In calculus, a vertical asymptote refers to a line that a function's graph approaches but never actually touches or crosses. It essentially represents a boundary where the function's value becomes infinitely large or decreases infinitely without bound. For the function in question, let's explore the vertical asymptote of \( f(x)=\frac{1}{x-4} \).

As we observe the function, it is clear that as the variable \(x\) approaches 4, the denominator \(x-4\) approaches zero, which makes the value of the function grow without limit. This not only affects the shape of the graph but also has implications for the function’s integrability. A common misconception is that a vertical asymptote always exists at a certain \(x\)-value; however, it is the behavior of the function near that \(x\)-value that determines its presence.
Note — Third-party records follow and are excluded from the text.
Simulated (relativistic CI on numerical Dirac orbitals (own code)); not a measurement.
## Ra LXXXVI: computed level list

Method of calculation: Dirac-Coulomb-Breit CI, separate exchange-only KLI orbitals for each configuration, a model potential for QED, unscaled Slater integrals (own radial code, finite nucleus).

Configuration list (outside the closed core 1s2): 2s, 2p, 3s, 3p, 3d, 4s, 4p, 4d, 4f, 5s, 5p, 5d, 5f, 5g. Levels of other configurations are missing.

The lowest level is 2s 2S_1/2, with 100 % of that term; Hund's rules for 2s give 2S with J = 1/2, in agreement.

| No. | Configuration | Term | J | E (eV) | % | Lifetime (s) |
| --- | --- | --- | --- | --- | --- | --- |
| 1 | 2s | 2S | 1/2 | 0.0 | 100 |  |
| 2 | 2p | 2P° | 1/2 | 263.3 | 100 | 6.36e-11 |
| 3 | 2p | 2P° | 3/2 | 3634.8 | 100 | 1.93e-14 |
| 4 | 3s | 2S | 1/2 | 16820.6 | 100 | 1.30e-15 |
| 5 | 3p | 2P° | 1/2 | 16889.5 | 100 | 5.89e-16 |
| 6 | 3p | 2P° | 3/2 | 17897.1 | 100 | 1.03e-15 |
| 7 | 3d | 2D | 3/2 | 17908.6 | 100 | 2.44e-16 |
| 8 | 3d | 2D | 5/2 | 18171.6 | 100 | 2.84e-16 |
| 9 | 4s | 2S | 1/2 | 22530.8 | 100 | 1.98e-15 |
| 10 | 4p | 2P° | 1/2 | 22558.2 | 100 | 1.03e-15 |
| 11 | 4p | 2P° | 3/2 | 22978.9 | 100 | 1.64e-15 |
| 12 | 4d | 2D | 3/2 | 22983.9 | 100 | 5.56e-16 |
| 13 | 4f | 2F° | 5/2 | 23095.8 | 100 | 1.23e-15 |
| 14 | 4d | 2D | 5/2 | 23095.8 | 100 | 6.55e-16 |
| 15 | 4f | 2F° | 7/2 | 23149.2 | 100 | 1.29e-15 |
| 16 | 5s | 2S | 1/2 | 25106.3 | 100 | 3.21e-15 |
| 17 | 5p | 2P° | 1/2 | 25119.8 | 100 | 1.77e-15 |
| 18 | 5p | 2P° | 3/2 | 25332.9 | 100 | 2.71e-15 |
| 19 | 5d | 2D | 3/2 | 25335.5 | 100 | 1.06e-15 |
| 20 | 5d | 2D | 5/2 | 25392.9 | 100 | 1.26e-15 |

A bounded function is one that has both an upper and a lower limit within which all its values lie over a certain interval. Think of it as a function that remains contained within an invisible box, never stepping outside its limits as it moves along the \(x\)-axis. For the function \(f(x)=\frac{1}{x-4}\), the situation becomes interesting.

When considering boundedness on the interval [3, 5], we must check if there are any values for \(x\) that would cause the function to exceed any limits. In our case, we find that at \(x = 4\), the denominator of the function becomes zero, and hence the function's value surges towards infinity. This singular point prevents the function from being considered bounded, since the 'invisible box' would have to be infinitely tall to contain the function's value at \(x = 4\).

An infinite discontinuity occurs at a point on a graph where the function literally 'jumps' to infinity. With the function we are considering, \(f(x)=\frac{1}{x-4}\), we see exactly this happening as \(x\) nears 4. The 'jump' to infinity is what creates the vertical asymptote we discussed earlier.

Discontinuities, especially infinite ones, are critical when we discuss the integrability of a function. They signify that the function is not defined at that particular point and thus, the area under the curve cannot be calculated in the standard way using definite integrals. This is because calculating area involves summation of infinitely many infinitesimally small values, and when the function is unbounded, this process does not converge to a finite number. As such, the presence of an infinite discontinuity in the interval of integration is a key factor to consider, and in this case, is the reason why our function is not integrable on the interval [3, 5].